Washington : Juno spacecraft has revealed interesting facts about Jupiter's giant red spot, a huge storm that has been brewing at least since humans first observed it in 1830.

The Juno aircraft collected data on Red Spot by travelling directly over it in July this year. NASA shared finding from the data on Monday at the American Geophysical Union Fall Meeting in New Orleans, Louisiana.

The Juno craft revealed that the massive storm goes far deeper below the clouds than researchers expected.

The animated video has been created with the images from the JunoCam imager on the Juno craft as well as with some computer-generated animations.

Juno aircraft was launched in 2011 with its main objective to know how deep are the roots of the giant red spot storm, a question researchers have now partially answered.

The researchers used the Microwave Radiometer on the craft to look down into the spot. Researchers have been running computer models to try to understand the old storm that is about 1.3 times as wide as Earth. Now with this new information about the depth of the storm, they can rule out a class of models that treat the storm similarly to a storm that we would have Earth because no storm on Earth has roots as deep as the Giant Red Spot does.

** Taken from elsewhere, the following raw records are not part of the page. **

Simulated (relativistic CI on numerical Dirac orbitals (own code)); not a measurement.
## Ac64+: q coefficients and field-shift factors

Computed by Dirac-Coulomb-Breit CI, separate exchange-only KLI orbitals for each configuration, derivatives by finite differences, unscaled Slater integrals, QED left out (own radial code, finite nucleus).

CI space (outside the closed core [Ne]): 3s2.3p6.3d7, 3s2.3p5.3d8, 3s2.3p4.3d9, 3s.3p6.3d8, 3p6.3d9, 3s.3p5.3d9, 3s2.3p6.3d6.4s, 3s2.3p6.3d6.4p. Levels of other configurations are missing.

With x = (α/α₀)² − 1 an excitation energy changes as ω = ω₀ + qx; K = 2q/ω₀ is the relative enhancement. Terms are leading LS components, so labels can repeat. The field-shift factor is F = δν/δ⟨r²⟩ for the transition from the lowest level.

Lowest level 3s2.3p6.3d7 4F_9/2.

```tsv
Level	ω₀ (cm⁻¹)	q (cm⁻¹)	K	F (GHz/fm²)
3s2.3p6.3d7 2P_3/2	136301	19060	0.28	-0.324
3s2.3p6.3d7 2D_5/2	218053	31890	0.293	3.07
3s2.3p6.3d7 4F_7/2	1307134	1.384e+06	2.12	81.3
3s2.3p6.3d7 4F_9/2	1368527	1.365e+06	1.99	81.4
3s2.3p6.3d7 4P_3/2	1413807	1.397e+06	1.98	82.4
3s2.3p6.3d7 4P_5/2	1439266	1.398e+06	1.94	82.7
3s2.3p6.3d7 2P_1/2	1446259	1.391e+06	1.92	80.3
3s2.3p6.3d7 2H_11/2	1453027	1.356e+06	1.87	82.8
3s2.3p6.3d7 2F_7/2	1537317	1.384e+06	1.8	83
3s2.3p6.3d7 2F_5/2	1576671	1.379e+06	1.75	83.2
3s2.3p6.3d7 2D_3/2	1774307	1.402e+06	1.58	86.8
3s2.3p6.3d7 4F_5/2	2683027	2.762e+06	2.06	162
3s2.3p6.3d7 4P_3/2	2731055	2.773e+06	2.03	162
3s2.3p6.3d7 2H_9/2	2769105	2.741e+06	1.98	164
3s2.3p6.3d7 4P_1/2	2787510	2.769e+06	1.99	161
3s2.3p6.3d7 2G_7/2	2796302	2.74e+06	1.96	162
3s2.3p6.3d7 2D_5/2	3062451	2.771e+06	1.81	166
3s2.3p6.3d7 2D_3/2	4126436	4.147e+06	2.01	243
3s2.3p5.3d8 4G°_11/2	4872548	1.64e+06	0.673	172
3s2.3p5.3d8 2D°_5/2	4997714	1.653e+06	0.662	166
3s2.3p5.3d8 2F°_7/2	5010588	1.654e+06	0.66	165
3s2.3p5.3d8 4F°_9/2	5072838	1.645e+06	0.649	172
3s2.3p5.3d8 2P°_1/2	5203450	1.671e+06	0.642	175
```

Juno has been circling the planet that’s made mostly of ammonia, methane, and water since it arrived in 2016 and makes an orbit about every 53 days. 

The craft is expected to complete 12 orbits of Jupiter total, while it’s ninth orbit is scheduled for Dec. 16. When it completes its 12th orbit, the craft is scheduled to plunge into the atmosphere of Jupiter similar to how Cassini met its end in September.